I have a data.frame where each ID has exactly 3 attributes. For simplification I put only 100 rows, although in my real dataset it's around a 1.000.000. There are around 50 different possible attributes. The attributes are a mixture out of numbers and characters.
data <- data.frame(id = 1:100,
a1 = sample(letters,100,replace = T),
a2 = sample(letters,100,replace = T),
a3 = sample(letters,100,replace = T),
stringsAsFactors=FALSE) %>%
as_tibble()
I want to know what are the most frequent combinations (the order does not matter)
So the outcome is supposed to be something like this
pattern | frequency
a,a,a | 10
A,b,c | 5
a,e,c | 4
... | ....
First I started to create a vector which contains all possible combinations:
possible_combinations <- combn(c(letters,LETTERS),3) %>%
t() %>%
as_tibble() %>%
unite("combination",sep="") %>%
pull()
Then I wrote this nested loop to count the frequencies:
counter = 0
inner_counter = 0
combination_counter = vector(mode = "numeric",length = length (possible_combinations))

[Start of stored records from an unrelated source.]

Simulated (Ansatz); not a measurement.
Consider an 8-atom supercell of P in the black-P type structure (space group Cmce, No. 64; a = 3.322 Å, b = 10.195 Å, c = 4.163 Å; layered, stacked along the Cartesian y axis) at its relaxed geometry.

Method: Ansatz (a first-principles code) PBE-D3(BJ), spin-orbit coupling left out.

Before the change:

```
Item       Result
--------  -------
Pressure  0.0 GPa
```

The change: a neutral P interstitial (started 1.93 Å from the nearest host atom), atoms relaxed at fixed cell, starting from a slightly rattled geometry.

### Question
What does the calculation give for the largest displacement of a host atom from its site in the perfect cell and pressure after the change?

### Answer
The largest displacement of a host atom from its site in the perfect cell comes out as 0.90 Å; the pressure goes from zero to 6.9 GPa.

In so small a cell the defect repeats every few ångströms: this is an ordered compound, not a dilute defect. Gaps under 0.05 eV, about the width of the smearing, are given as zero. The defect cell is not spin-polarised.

for (j in 1:length(possible_combinations)){
for (i in 1:nrow(data)){
# inner Counter Counts when Attribute of one ID is in one combination
inner_counter = inner_counter + str_count(possible_combinations[j] , data[[i,2]] )
inner_counter = inner_counter + str_count(possible_combinations[j] , data[[i,3]] )
inner_counter = inner_counter + str_count(possible_combinations[j] , data[[i,4]] )
# if all three attributes are in a combination, then the Counter increases by one
if(inner_counter == 3) {
counter = counter + 1 }
inner_counter = 0
}
# combination_counter is a vector which saves the frequency with
# which a combination ocurred in all different ids
combination_counter[[j]] = inner_counter
inner_counter = 0
}
I know this is really not very R like, but I don't know how to do it in a different way. The runtime is even bad for my little toy example and it's almost infeasible for my real data.